I first discovered Craig's List in 1998. I was living in San Francisco with my parents and trying to decide what I wanted to do with my life as I had just graduated from college, and like all pot-head liberal arts students with a shiny new degree in English (with a concentration in post-modern studies, just to make me and this post even more excruciating), I was unemployed and living with my parents. Freeloading off of the parents was losing its luster. They had recently shifted their focus off of dissecting my, their only child's every move, and had instead diverted it to one another. The results were not pleasant. Moving to DC was at this point, a zygote of an idea, so I was entertaining plans to stay in San Fran. The weather was okay and although I had no friends, I thought I could maybe find some if I managed to break out of the cocoon I had built for myself upon arriving in the city and realizing that the real world did not actually resemble a wacked-out commune populated by sneering hipsters and neo-hippies greatly in need of showers (this was a shock at the time--an unwelcome one at that), as my college experience did.

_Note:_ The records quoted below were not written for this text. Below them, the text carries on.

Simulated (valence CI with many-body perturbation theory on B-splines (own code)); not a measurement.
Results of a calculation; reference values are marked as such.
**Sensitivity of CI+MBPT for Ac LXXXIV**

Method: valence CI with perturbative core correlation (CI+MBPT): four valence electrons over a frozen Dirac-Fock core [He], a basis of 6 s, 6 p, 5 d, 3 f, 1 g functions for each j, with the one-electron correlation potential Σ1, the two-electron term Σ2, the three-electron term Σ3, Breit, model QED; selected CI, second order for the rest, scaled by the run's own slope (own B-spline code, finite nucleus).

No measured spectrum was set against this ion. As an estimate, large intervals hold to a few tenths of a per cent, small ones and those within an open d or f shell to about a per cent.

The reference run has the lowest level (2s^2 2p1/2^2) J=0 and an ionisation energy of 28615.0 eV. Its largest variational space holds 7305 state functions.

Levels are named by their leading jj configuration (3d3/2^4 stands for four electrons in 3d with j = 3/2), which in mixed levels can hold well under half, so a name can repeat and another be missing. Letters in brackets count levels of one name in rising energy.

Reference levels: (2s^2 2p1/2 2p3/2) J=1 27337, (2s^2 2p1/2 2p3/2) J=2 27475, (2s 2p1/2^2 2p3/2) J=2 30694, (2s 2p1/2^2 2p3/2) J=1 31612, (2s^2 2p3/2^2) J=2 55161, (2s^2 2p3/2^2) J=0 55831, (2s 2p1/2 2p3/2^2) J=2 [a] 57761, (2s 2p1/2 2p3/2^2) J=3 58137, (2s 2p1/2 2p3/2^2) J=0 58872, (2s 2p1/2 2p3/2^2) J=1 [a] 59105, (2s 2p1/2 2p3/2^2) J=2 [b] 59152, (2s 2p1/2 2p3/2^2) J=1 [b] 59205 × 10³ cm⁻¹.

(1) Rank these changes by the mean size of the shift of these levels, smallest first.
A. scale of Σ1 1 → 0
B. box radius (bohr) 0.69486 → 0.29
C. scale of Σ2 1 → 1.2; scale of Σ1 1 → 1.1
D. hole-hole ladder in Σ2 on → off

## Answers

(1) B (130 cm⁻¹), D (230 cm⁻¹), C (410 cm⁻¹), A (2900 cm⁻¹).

Like any malcontent, my first instinct was to hop on Craig's List in search of employment and housing options. This was a time (and maybe it's still true in San Fran) where people posted appealing professional opportunities on CL. Rather than the crappy freelance technical writing shit I find today on the DC branch of CL, there were interesting jobs at places I would want to work, like ad agencies and museums. I never applied for any of these gigs because I eventually decided to move east where I had friends, and more importantly, where I did not have parents.
Fast forward to the present. CL in DC is a total mess. Rants and Raves seems to exist soley for the purpose of railing against fat chicks, bragging about incomes, and blabbing about boring political matters in totally uninformed and dull manners. I suppose the housing ads are good, but that's all the credit I am willing to give it.
I determined some time ago that because CL was so lacking in benefits that the least I could do was use it to entertain myself by posting bogus ads in the Missed Connections. This was not unlike the times in college when my friend A and I would make signs for parties that didn't exist (at addresses that did) and plaster them all over the library and the student mail room. Good old immature, pointless pranking. In perusing
this site today I learned that I am not the only one who does this. I'm sure plenty of others do as well but since I haven't read about them I can't know for sure.
The approach taken by Blair contrasts sharply with mine. For starters, she's funnier than I am. Secondly, her posts are outrageously out there. I always sought to make them sound almost exactly like everyone else's while subtly making fun of everyone else's (you: white baseball cap, khakis, blue button down, brown hair, athletic, drinking a miller light at Mug Night at Whitlows)(everyone in DC looks alike, get it? original, i know) (me: blond hair, slender, wearing a cardigan, camisole, short skirt) (more of the same, ha ha). The post would then describe some totally generic encounter about a shared love of a sports team, a bummed smoke, and a request for future interaction. Then I would sit back and wait for the responses to pour in. Which they did, and it was comical yet slightly sad. I could never tell which of the guys who responded were on to prank and which ones wrote in ernest. Eventually, the ruse would bore me and I'd craft a different faux-encounter. Then I tired of the activity and stopped posting.
Blair's on the other hand, are completely the opposite. She writes of throwing eggs off balconies when stoned and her desire for encounters with men in bunny outfits wielding giant carrots. It's all incredibly amusing and I encourage you to check it out.
Posting fake ads to Craig's List is entirely snarky and underhanded, embodying the worst qualities of ironic sneering hipsterdom. But it does add entertainment to a blah afternoon at the office. Perhaps our antics will inspire more of the same for some of you dear readers.